What is a proper solution to optimize Keras with n_jobs > 1? Many thanks

Source

superluminance

Most helpful comment

This worked for me!

# hide all deprecation warnings from tensorflow
import tensorflow as tf
tf.compat.v1.logging.set_verbosity(tf.compat.v1.logging.ERROR)

import optuna
import gym
import numpy as np

from stable_baselines import PPO2
from stable_baselines.common.evaluation import evaluate_policy
from stable_baselines.common.cmd_util import make_vec_env

def optimize_ppo2(trial):
    """ Learning hyperparamters we want to optimise"""
    return {
        'n_steps': int(trial.suggest_loguniform('n_steps', 16, 2048)),
        'gamma': trial.suggest_loguniform('gamma', 0.9, 0.9999),
        'learning_rate': trial.suggest_loguniform('learning_rate', 1e-5, 1.),
        'ent_coef': trial.suggest_loguniform('ent_coef', 1e-8, 1e-1),
        'cliprange': trial.suggest_uniform('cliprange', 0.1, 0.4),
        'noptepochs': int(trial.suggest_loguniform('noptepochs', 1, 48)),
        'lam': trial.suggest_uniform('lam', 0.8, 1.)
    }


def optimize_agent(trial):
    """ Train the model and optimize
        Optuna maximises the negative log likelihood, so we
        need to negate the reward here
    """
    model_params = optimize_ppo2(trial)
    # env = DummyVecEnv([lambda: gym.make('CartPole-v1') for i in range(n_cpu)])
    env = make_vec_env(lambda: gym.make('CartPole-v1'), n_envs=16, seed=0)
    model = PPO2('MlpPolicy', env, verbose=0, nminibatches=1, **model_params)
    model.learn(10000)
    mean_reward, _ = evaluate_policy(model, gym.make('CartPole-v1'), n_eval_episodes=10)
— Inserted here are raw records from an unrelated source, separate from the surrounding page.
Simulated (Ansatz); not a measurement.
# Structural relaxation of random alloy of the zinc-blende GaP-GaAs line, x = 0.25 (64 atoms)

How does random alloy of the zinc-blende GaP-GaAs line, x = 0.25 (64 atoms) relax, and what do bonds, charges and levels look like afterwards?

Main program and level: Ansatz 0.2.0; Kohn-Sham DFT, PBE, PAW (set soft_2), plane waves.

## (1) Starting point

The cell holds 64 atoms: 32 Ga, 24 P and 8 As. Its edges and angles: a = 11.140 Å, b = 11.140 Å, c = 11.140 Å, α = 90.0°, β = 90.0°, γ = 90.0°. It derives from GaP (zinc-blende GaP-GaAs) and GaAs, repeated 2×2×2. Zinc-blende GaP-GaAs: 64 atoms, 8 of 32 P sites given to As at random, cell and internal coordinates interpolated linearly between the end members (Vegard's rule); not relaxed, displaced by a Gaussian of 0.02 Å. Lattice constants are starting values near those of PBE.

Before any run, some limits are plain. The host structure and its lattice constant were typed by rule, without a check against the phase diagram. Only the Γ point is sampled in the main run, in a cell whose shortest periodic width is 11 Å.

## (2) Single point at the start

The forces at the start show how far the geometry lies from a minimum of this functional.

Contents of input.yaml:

    return -1 * mean_reward

if __name__ == '__main__':
    study = optuna.create_study()
    study.optimize(optimize_agent, n_trials=100, n_jobs=4)

josiahcoad on 20 Jun 2020

👍2

All 4 comments

I think the issue is mainly caused by Tensorflow, which is the default backend of keras. It requires a special care to work with multi-threading because it has a session as a global variable.

In the case of this issue, a Tensorflow session is shared by multiple trials. The trials try to update a single computational graph in the session, and they destroy the graph. To avoid this issue, we need to create a separated session for each trial.

I have two workarounds.

Use K.set_session()

We can specify the Tensorflow session by using K.set_session() function of keras. To create a separated session for each trial, we can modify the objective function as follows:

def objective(trial):
    # Clear clutter form previous session graphs.
    # keras.backend.clear_session()  # comment out this line

    # The data is split between train and test sets.
    (x_train, y_train), (x_test, y_test) = mnist.load_data()
    ...

def objective_tf(trial):
    # Clear clutter form previous session graphs.
    keras.backend.clear_session()

    with tf.Graph().as_default():
        with tf.Session() as sess:
            K.set_session(sess)
            return objective(trial)

if __name__ == '__main__':
    study = optuna.create_study(direction='maximize', pruner=optuna.pruners.MedianPruner())
    study.optimize(objective_tf, n_trials=4, n_jobs=4)
    ...

This workaround still has a minor problem. Although all trials successfully completed, I sometimes encountered the following exceptions:

tensorflow.python.framework.errors_impl.CancelledError: Session has been closed.

Create multiple studies

Instead of using n_jobs option of Study.optmize, you can use distributed optimization feature of optuna to run trials in parallel.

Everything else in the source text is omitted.